Then, in 2024, Lyman launched an upstart campaign to run against incumbent Republican Gov. Spencer Cox, who only a few years earlier had been chipping in for Lyman’s legal defense. During the campaign, he took aim at Cox’s signature initiatives: Disagree Better, a program he’d created as head of the National Governors Association to urge people to dial back exactly the sort of polarizing rhetoric Lyman specializes in. It won Cox plaudits nationally, but in Utah, Lyman found “Disagree Better” a rich source of campaign punchlines. At an event I attended in 2024:

Lyman told the crowd that basically, Cox’s initiative is predicated on a lie. The notion that “you either agree with me, or you disagree with me on my terms. And that’s what’s happening right now in this in this state and this election with Governor Cox.” In fact, the whole effort was “a leftist, Marxist tactic to get people to drop their opinions. It’s manipulation to silence them.” He insisted that the whole enterprise might work if people on the other side would tell the truth, “Then maybe,” he said, “we could disagree better.”

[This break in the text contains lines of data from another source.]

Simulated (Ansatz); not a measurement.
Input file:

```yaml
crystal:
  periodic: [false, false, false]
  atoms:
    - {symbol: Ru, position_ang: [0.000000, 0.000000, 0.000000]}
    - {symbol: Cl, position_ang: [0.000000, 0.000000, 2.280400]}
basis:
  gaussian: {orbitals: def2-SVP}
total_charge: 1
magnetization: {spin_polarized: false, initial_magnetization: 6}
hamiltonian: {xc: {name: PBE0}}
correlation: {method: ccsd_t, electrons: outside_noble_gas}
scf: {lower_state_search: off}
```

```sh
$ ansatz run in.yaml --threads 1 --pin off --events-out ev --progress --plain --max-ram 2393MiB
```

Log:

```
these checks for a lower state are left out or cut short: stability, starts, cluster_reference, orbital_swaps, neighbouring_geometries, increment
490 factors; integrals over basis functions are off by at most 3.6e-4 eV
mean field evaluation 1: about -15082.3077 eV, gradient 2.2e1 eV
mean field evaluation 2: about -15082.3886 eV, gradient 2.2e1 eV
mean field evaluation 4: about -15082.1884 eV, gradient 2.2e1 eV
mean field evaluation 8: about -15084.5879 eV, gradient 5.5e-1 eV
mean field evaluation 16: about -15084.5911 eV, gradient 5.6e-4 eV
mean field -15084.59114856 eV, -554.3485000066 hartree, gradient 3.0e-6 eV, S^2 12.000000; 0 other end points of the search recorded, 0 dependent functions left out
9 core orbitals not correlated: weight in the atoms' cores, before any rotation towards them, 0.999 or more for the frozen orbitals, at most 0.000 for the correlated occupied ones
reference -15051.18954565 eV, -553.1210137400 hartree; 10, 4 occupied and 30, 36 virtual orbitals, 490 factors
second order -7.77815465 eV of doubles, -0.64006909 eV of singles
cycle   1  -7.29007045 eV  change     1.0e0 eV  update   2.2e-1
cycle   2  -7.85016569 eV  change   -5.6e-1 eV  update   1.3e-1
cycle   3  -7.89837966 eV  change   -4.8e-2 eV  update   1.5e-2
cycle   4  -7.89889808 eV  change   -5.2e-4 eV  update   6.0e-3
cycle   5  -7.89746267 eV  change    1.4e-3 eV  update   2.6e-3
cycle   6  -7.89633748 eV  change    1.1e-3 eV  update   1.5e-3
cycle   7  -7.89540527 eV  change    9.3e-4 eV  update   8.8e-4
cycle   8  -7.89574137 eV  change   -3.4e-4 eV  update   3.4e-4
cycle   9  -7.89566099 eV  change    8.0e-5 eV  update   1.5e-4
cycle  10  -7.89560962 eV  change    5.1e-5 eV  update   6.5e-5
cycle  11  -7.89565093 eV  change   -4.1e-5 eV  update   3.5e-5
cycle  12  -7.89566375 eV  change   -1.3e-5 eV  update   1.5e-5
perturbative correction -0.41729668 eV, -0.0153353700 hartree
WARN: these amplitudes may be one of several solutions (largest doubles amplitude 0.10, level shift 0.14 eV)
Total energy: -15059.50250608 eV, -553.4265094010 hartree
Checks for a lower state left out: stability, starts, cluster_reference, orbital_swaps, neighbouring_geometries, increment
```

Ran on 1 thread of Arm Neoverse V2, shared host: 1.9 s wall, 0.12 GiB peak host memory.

Lyman ultimately lost the GOP primary but ran as a write-in candidate in the November general election, which he also lost. Undeterred, he filed challenges and lawsuits against various state officials, trying to prove that Cox had stolen the election. He had some familiarity with this strategy, having been active in the “election integrity” movement kicked off by Trump’s attempt to overturn the 2020 election. Lyman even appeared at events with My Pillow guy Mike Lindell that promoted fraudulent election conspiracy theories.

Politically, there’s not a whole lot of distance between Lyman’s views and those of his much better-funded opponent, Celeste Maloy, particularly when it comes to federal control of public lands—a hot-button issue in the district. In fact, while Lyman protested in Recapture Canyon with the Bundys in 2014, Maloy is actually related to them. She’s Cliven Bundy’s niece by marriage and cousin of the far-right militant Ammon Bundy, Cliven’s son who staged an armed takeover of the Malheur National Wildlife Refuge in 2016.

Maloy’s ties to Utah don’t run particularly deep. She grew up in a small town in Nevada but did attend college and law school in Utah. She was first elected in a special election in 2023 to fill the remaining term of retiring Rep. Chris Stewart (R-Utah), for whom she’d worked as an attorney. Stewart backed her campaign, but even then, Maloy barely made it through the three-way primary.

A challenger unsuccessfully sued to get her off the primary ballot, arguing that she was ineligible to run because her voter registration in Utah was inactive before she filed as a candidate, and she hadn’t voted in the state in 2020 or 2022. As a Hill staffer, she’d been living in Virginia, but Maloy had claimed her sister’s address in Cedar City as her permanent residence. She ultimately prevailed and remained on the ballot. But even cousin Ammon endorsed someone else in the race.

When Maloy ran for her first full term in 2024, Trump backed her, as did most of the Utah congressional delegation—except Sen. Mike Lee, who supported one of her opponents. Even with the support of the state’s Republican establishment, she won the GOP primary by just 176 votes—less than one percent and hardly a sign of a deep well of support. This year, she’s had an 8-1 fundraising advantage over Lyman. Yet Maloy barely bested him at the GOP nominating convention in April.

Utah candidates have two paths for getting on a primary ballot. They can collect petition signatures or win enough delegate votes at a state nominating convention. Lyman has been wildly popular with convention delegates, who tend to be more MAGA than other Republicans. When he ran for governor in 2024, convention delegates overwhelmingly voted for him over Cox, whom they booed.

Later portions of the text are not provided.